Had Chelsea fans been offered 21 points from their opening 11 Premier League matches, the majority would have been hesitant to take them with any true gratitude. But, with almost a third of the campaign gone, that is where the Blues find themselves – sandwiched between slow starters Manchester United and surprise package Southampton in fourth place.
Manager Jose Mourinho is likely to be slightly dissatisfied with his team’s start, particularly considering the brouhaha which accompanied his return to Stamford Bridge, six years after vacating the hot seat first time around. With the two Manchester clubs also undergoing managerial upheaval, Chelsea will have hoped they could capitalise on a feel-good factor in west London.

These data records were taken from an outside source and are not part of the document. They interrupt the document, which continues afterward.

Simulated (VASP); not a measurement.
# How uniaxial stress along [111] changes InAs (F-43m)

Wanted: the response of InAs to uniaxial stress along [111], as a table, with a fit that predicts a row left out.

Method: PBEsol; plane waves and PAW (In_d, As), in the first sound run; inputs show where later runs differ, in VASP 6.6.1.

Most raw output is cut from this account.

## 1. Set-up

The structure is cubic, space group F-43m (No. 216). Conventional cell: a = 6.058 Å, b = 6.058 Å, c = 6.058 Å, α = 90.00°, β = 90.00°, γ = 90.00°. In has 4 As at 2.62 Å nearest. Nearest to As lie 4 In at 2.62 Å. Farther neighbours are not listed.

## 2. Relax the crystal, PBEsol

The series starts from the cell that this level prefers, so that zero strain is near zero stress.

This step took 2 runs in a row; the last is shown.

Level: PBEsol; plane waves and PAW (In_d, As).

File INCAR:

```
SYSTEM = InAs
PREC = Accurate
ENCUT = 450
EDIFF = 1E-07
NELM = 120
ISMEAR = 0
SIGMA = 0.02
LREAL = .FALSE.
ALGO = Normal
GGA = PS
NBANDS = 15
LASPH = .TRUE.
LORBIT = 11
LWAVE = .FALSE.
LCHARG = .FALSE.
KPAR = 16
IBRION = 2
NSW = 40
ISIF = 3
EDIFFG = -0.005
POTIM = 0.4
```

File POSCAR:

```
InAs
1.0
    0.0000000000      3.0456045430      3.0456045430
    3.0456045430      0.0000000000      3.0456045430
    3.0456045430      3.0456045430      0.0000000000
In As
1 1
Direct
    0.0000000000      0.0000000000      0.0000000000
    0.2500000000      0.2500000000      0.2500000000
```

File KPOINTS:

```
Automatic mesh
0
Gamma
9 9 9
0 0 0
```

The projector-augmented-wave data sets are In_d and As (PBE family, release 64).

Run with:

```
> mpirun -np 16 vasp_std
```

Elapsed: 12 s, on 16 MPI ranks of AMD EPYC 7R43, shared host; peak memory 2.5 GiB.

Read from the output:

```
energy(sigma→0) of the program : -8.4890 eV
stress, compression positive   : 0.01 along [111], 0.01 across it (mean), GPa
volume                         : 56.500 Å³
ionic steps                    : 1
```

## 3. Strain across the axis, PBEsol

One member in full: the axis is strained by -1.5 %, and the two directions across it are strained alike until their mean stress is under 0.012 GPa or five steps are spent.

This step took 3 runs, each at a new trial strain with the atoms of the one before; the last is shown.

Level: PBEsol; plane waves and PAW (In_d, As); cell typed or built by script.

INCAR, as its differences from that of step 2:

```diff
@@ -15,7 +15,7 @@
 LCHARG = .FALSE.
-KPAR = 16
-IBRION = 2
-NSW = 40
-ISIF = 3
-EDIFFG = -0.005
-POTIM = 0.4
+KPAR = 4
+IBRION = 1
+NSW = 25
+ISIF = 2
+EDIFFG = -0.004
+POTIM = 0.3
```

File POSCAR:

But the honeymoon period was short. Mourinho had barely slipped into his Hawaiian patterned shirt, shorts and sandals when the Blues lost to Everton and Basel in September. The Ray-Ban sunglasses were immediately removed.
Chelsea immediately got themselves back on track with eight wins out of the next nine in all competitions, but the brakes have been applied again in recent weeks after a dismal defeat to Newcastle United and a heavily Andre Marriner-assisted point at home to West Bromwich Albion.
Ordinarily, these failures would be seen as too frequent for a Mourinho team; too common for a club with serious title ambitions. But Chelsea’s saving grace has been the underperformance of their rivals.
Manchester United have spluttered and stammered in the early stages of David Moyes’ reign, while their city rivals have been even more inconsistent under Manuel Pellegrini. Meanwhile, Andre Villas-Boas has been unable to assemble his undoubted attacking talents at Tottenham Hotspur into a cohesive, dangerous unit.
That leaves only current table toppers Arsenal and Liverpool – the forgotten sides of Premier League past – as the only remotely realistic title challengers to be able to argue that they have had a better start than the Blues. Even then, Mourinho can direct us to the points tally of the Gunners and how Chelsea are only four points away.
It’s reaching the stage of the season where the Premier League table begins to take shape. Last year, November was desperately poor for Chelsea, who failed to record a single domestic win as Roberto Di Matteo left and Rafael Benitez came in.
But for an excellent conclusion to the season under the Spaniard, that dismal return of points in late autumn – which included a defeat to West Brom and draws with Swansea and Fulham – could have ultimately cost the club a place in the Champions League.
Another stutter in upcoming matches against West Ham, Southampton, Sunderland and Stoke – regardless of the form of their title-chasing rivals – could bring the campaign to its knees again.